Simultaneous Equations: Solving [eq2] and Plugging into [eq1]

[camino]

Homework Statement

[eq1]: (Va-Vb)/(2i) = {[Vb-(10<0)]/(4-8i)} + {(Vb)/(6i)}

[eq2]: (Va-Vb)/(2i) = (8<20) - Va

Homework Equations

Note: < is angle

The Attempt at a Solution

Solving [eq2]

(Va-Vb) = 2i[(8<20) - Va]
(Va-Vb) = (2i)(8<20) - (2i)(Va)
-Vb = (2i)(8<20) - (2i)(Va) - Va
Vb = -(2i)(8<20) + (2i)(Va) + Va
Vb = -(16<110) + (2i)(Va) + Va

Then plugging into [eq1]

[Va + (16<110) + (2i)(Va) + Va]/[2i] = {[-(16<110) + (2i)(Va) + Va - (10<0)]/[4-8i]} + {[-(16<110) + (2i)(Va) + Va]/[6i]}

[2Va + (16<110) + (2i)(Va)]/[2i] = {[-(16<110) + (2i)(Va) + Va - (10<0)]/[4-8i]} + {[-(16<110) + (2i)(Va) + Va]/[6i]}

I am stuck at this point. If I could find the LCM of the the 2 fractions on the right and add them together I would be fine, but since there are imaginary numbers I'm not sure if that's even possible. (I tried using the lcm feature on my TI-89, didn't work).

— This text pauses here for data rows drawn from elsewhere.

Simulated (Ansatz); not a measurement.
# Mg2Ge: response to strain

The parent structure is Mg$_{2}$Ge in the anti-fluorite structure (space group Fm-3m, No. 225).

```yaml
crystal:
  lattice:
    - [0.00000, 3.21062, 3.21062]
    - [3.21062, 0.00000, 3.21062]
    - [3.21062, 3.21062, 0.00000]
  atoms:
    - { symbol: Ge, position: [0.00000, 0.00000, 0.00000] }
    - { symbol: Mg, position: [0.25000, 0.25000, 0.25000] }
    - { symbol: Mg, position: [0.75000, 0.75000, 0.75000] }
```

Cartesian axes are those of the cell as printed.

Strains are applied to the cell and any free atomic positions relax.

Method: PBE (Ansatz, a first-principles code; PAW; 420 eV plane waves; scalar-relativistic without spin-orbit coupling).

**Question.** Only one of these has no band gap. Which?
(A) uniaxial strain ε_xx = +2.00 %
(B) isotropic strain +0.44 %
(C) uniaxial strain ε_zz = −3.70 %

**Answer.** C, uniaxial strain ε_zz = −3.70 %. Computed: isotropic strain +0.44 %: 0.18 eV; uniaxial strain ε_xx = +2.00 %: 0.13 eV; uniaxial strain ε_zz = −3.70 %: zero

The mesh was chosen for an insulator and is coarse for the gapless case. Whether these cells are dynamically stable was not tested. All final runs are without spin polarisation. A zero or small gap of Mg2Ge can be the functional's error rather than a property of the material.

Or if there's a better way to solve this please let me know. Thanks.

 

[berkeman]

Homework Statement

[eq1]: (Va-Vb)/(2i) = {[Vb-(10<0)]/(4-8i)} + {(Vb)/(6i)}

[eq2]: (Va-Vb)/(2i) = (8<20) - Va

Homework Equations

Note: < is angle

The Attempt at a Solution

Solving [eq2]

(Va-Vb) = 2i[(8<20) - Va]
(Va-Vb) = (2i)(8<20) - (2i)(Va)
-Vb = (2i)(8<20) - (2i)(Va) - Va
Vb = -(2i)(8<20) + (2i)(Va) + Va
Vb = -(16<110) + (2i)(Va) + Va

Then plugging into [eq1]

[Va + (16<110) + (2i)(Va) + Va]/[2i] = {[-(16<110) + (2i)(Va) + Va - (10<0)]/[4-8i]} + {[-(16<110) + (2i)(Va) + Va]/[6i]}

[2Va + (16<110) + (2i)(Va)]/[2i] = {[-(16<110) + (2i)(Va) + Va - (10<0)]/[4-8i]} + {[-(16<110) + (2i)(Va) + Va]/[6i]}

I am stuck at this point. If I could find the LCM of the the 2 fractions on the right and add them together I would be fine, but since there are imaginary numbers I'm not sure if that's even possible. (I tried using the lcm feature on my TI-89, didn't work).

Or if there's a better way to solve this please let me know. Thanks.

Perhaps it can be solved in that polar format for the complex numbers, but I would find it easier to solve it in rectangular format. That is, convert each complex number from "magnitude>angle" format into A+jB format. Then to solve, the real parts have to be equal, and the imaginary parts have to be equal. You can convert it back to polar form in the end, if that's the format that the complex number answer is supposed to be in.